Thursday, April 12, 2018

A white woman walks into a black church. A social experiment.

The precursor to this experiment is that I am a white woman, a single mom of three white children and my home church is predominantly white. Most of my closest friends are white and the community I live in is largely white. I live in a middle class lifestyle and live in the absolute abundance of white privilege. If you want to know personal view of white privilege, it is that I despise it. I am, inherently, part of the problem because I am white. Though I do however, challenge my belief system, vocally stand up for racial justice and do not personally carry with me a taught racist belief system, I am systematically a part of what divides us.

A few years ago I read an article that spoke about the actions we can take to make change. Surround yourself with people who look, think and act differently then you.  To create open and non judgmental or prejudice dialog about what it is to be a person of color. Show up without the defense system that I am personally not racist and listen to the truth of what it is to be on the receiving end of the atrocity that is our judicial system, our school system, our health system, are segregation of society and judgment on those who start out life without privilege of any kind. I can tell you this, being white means you are a part of this problem. There is no defense card here for you. You live, breathe, eat, drive and walk this Earth with ease. You do not live in fear, the kind of fear that people with dark skin are born into. 

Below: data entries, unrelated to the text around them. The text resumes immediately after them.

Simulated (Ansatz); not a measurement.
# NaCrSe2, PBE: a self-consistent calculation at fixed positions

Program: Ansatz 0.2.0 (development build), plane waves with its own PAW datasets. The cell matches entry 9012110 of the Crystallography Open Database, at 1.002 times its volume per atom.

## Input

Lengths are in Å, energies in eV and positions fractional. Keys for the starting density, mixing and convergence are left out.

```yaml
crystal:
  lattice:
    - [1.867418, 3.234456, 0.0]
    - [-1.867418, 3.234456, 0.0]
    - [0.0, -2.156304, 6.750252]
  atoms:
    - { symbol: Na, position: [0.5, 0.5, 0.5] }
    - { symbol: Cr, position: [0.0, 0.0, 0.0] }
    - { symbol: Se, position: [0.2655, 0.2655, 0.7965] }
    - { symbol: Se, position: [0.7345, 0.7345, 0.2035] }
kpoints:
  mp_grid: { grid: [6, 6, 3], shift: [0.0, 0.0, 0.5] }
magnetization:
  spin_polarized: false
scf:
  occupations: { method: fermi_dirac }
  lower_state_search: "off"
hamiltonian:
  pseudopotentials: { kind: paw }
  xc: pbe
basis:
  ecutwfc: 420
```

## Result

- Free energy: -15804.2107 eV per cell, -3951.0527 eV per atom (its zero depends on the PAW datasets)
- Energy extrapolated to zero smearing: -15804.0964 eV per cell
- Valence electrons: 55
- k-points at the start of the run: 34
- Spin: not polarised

I decided that in order for me to gain further perspective I did need to make myself uncomfortable. How I chose to do that was to go to a church in a different community than mine, a community where the demographic is that of low income and much poverty. A town with section 8 housing and that people belittle. I chose a Baptist church that is roughly 98% black. I needed to enter with a sense of curiosity and be receptive to the possibility I am simply not welcome. I felt nervous, excited, anxious and beyond willing to show up. If I can't walk into a church with people who look differently than me than how could I really show up in a community that looks differently than me. 

The first night I entered the church I received smiles. I was openly embraced with hugs and was told how happy they were I was there. I sat down in the middle of the pews and listened in awe to the most beautiful gospel music I had ever heard. My soul immediately felt overjoyed. The sermon spoke so much truth that I left an overwhelming sense of belonging. 

I decided I should return. I went a few times and each time was greeted in the same way and was welcomed to become a member of the church. I recall an older woman holding my hand and we walked together talking about how wonderful it was to be so tall as woman and how much we enjoyed one another. 

The next experiment was bringing my children. I wondered how they would feel being the only white children in Sunday school. What I noticed was that they did not notice. It did not occur to them there was any difference, nothing to note whatsoever. This made me immensely happy. My youngest son was having a tough time in Sunday school one morning, so a sweet man decided to take on the task of keeping him happy and entertained instead of disrupting my time receiving the word. He was so kind and understanding and my son just adored him. 

In the times I went to that particular church I never, not for one second, felt out of place. In fact I have not been to a church where the members so openly embraced me and wanted to know me. I even ran into a member while I was shopping one day and he came over, introduced himself and his mother and told me how the church had taken him in while he was homeless and helped give him the strength to believe in himself. He now owns his own business. I could have cried. What love, what motivation and what a strong community I had entered.

Months later I decided to embrace yet another social experiment. This one was very different from the first. I went to a predominantly black night club in Oakland. Now listen, I can only imagine what it looks like to see a tall drink of water like me, white as snow, walk into a room with drinking and dancing and all the sexual energy of a club. I wondered if they would eyeball the hell out of me until I was so uncomfortable that I left. 

In the three times I went there, one of which I went alone, I was so loved on by both men and woman. It was another breakthrough in the divide for me personally. 

I was left to wonder this: how would that experience have looked if I was black and I walked into a white church. If I was black and walked into a white club. My thoughts are, it would not have been so loving, caring, nurturing or embracing. Though I will never have that opportunity in my life to experience that, I know this country is not in favor of that.

In conclusion of my social experiments, I feel a sense of love and sadness. Sadness this experiment needs to even exist. Sadness that I know it does not work the same the other way around. Frustration that our communities are divided and I am well aware I am living a very white life. 

I am open to discussions on this. Please reach out if you have comments regardless if its love or hate or something in between. The dialog is open and the more I can learn, the more objective and unbiased I can be. I promise you, I get it wrong a lot.